Tiling adhesive is available in most hardware stores and is relatively inexpensive. The bond to both the tesserae and the backer material is improved by adding a commercial tile bonding agent and priming the backer material with the same product, before applying the paste. Alternatively you can mix your own cement mortar, at one part cement to 3 parts sand – but best add a polymer waterproofing / bonding agent to improve the durability and adhesion of the paste. Cement based adhesives are suited for the indirect method of mosaics for making an adhesive bedding and are best for outdoors work and for floors and heavily trafficked areas.


Polyvinyl Acetate (PVA) is water soluble, readily available household glue that can be used for non load bearing internal work, such as wall plaques. A waterproof variety is also available called EVA, but it is also not suited for external work. These glues are especially suited for the direct method of mosaics as the mosaic blocks or tiles can be individually buttered with the glue, prior to placing.


Water soluble craft glue or wallpaper paste is used to adhere the mosaic tiles to the paper backing sheet for the indirect method.


There are a number of epoxy resins suitable for both internal and external mosaic work. These two part, very strong technical adhesives are somewhat tricky to deal with as they are extremely sticky, can be quite runny and usually set fairly fast. Not for the beginner to mosaics.


Clear Silicone is useful for working with glass mosaics as it lets through light, it also does not damage the silvering on mirror tiles, but some silicones are not suited for use against cement backing surfaces.

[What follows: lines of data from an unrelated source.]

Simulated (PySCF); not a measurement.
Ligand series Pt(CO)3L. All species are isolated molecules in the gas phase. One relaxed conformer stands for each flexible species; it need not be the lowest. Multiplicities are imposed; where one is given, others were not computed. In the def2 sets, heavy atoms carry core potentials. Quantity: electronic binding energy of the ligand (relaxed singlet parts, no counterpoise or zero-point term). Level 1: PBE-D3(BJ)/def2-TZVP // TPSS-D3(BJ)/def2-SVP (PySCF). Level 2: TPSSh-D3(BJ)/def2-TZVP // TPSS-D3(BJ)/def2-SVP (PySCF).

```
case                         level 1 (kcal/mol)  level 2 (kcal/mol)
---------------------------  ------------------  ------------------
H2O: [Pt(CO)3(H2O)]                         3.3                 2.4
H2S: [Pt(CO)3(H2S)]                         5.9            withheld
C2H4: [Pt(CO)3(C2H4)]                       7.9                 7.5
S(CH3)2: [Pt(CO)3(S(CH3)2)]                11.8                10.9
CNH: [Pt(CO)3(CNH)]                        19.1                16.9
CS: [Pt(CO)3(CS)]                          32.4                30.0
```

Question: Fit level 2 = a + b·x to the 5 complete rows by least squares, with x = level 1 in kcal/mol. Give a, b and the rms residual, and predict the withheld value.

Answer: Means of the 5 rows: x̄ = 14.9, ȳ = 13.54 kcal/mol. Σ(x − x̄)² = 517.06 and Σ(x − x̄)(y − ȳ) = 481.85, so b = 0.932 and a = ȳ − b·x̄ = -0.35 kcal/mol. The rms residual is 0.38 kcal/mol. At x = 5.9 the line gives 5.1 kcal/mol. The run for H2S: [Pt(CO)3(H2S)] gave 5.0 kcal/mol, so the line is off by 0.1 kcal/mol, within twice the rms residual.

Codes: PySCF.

The grouts that we use for mosaics are usually cement based tiling grouts, inexpensive at any tiling or hardware store. A small bag of grout goes a long way. Additives are available to make them more waterproof, wherever this is important. They come in a variety of colours and can also be stained further to suit.

For the purist, plain cement mortar may also be mixed up if preferred – usually at the ratio of one cement to three sand. Pure cement, used without sand, is not usually advised as it shrinks and can crack or pull away from the tesserae while setting. The best bet is to buy your grout ready made.

There are many other more specialised types of grout available, which can be used to enhance the look or improve water proofing and frost resistance. These include epoxy pastes and other hi-tech resins.

A firm favorite is polyester resin ( used in car body filler and glass fibre applications). These 2-part resins are cheap and are readily available from hardware stores and motor parts dealers. There are a large range of coloring tints available to suit these products, including incredibly brilliant metallic tints such as  silver and gold – wonderful for experimenting with, if you are looking for special effects. Smearing or spillage is easily cleaned up with a little acetone (nail varnish remover)

It is difficult to tell from the grout powder or wet slurry what the final visual effect of the grouting will be. It always makes sense to experiment with the color of the grout, before commiting yourself finally (and thereby possibly permanently ruining the look of a great project). So always make up a little of the grout as a trial and allow it to dry, so that you can be sure of what the final (dry) color will be.

A common-sense technique, often used, is to photograph the work before grouting, print a few color copies onto plain paper, and then try coloring in the missing grout gaps with a child’s coloring pencils or pastel crayons, until you are satisfied with the overall effect.